Surveys
UK Financial Institutions Plan More AI investment – Lloyds Bank

UK-based Lloyds Bank has released artificial intelligence-focused findings from its annual Financial Institutions Sentiment Survey, capturing insights from over 100 senior decision makers at banks, insurers, private equity shops, and asset and wealth managers. It shows a shift in sentiment, with institutions viewing AI as more of an opportunity than a threat.
According to the latest Lloyds Bank Financial Institutions Sentiment Survey (FISS), the sector is entering a new phase of AI maturity, with firms reporting tangible business benefits and increased investment in the technology over the last 12 months.
The annual survey, which captures insights from over 100 senior leaders across the UK’s largest banks, asset and wealth managers, insurers, and financial sponsors, reveals a sharp rise in AI adoption and impact. The annual survey opened on 1 April 2025 and ran until 19 May 2025.
Fifty-nine per cent of institutions now report improved productivity from AI, compared with 32 per cent in 2024, while 33 per cent are enhancing client experience compared with 14 per cent in 2024. Twenty-one per cent of respondents also said that AI is directly driving business growth versus 8 per cent in 2024.
The momentum is fuelling a shift in sentiment, with 91 per cent of institutions now viewing AI as more of an opportunity than a threat, up from 80 per cent in 2024. With confidence rising, investment is increasing. Over half of institutions said they plan to increase AI investment over the next 12 months, with a further 22 per cent maintaining current levels of spend.
Looking ahead, institutions see AI as a strategic lever, with 54 per cent expecting it to deliver competitive advantage, and 53 per cent anticipating cost savings, the survey reveals. Fifty-two per cent of respondents also believe that it will drive business growth while 50 per cent said it will help build a more technologically skilled workforce.
To support this, nearly half of institutions have set up dedicated AI teams, while 20 per cent have partnered with external AI providers to accelerate adoption. Beyond this, there is optimism about AI’s potential to benefit the broader economy, with 63 per cent of institutions believing that advancements in AI will support UK economic growth. However, many feel that further momentum is needed, with 70 per cent saying that the UK should accelerate its national AI strategy to keep pace globally, the survey reveals.
“The productivity uplift alone is a compelling sign that these technologies are already reshaping the industry. We remain focused on supporting financial institutions to embed the technology in a way that drives measurable outcomes,” Lisa Francis, head of institutional coverage at Lloyds Bank Corporate & Institutional Banking, said.

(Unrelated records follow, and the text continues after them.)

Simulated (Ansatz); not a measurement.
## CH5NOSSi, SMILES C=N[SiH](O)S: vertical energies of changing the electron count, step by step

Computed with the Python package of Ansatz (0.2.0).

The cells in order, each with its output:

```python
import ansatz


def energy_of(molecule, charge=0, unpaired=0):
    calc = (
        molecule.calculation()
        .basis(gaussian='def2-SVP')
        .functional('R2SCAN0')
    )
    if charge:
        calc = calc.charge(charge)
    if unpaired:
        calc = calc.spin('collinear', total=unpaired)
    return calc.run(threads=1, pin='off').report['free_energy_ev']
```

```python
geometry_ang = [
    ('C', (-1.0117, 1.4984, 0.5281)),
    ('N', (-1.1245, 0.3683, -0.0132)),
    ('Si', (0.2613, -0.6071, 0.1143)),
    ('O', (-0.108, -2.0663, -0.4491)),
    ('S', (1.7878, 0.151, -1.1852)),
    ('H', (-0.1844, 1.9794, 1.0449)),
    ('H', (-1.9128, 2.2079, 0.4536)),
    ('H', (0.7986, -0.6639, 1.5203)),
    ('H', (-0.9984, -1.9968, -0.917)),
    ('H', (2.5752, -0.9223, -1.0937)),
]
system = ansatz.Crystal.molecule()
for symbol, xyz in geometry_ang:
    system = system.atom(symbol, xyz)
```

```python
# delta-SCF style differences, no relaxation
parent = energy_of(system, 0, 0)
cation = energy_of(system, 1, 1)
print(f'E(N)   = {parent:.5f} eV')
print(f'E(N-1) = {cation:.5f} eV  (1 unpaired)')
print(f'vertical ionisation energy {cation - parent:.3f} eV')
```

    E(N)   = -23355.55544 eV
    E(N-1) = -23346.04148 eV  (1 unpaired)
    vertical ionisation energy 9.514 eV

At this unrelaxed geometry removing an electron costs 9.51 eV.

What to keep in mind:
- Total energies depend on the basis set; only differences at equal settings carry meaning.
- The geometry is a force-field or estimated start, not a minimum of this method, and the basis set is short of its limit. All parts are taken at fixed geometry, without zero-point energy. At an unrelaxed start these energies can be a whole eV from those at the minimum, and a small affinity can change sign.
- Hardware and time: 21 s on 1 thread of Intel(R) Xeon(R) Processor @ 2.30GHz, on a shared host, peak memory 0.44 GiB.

“We’re seeing AI move firmly into the execution phase. Institutions are building on early investments and delivering tangible outcomes, such as productivity gains and sharper customer insights,” Rohit Dhawan, director of AI and advanced analytics at Lloyds Banking Group, added. “At Lloyds, we now have over 800 models in operation, representing more than 200 AI use cases, designed to enhance colleague and customer experience, and we believe that, with the right focus, the UK has an opportunity to lead in responsible AI adoption across financial services.”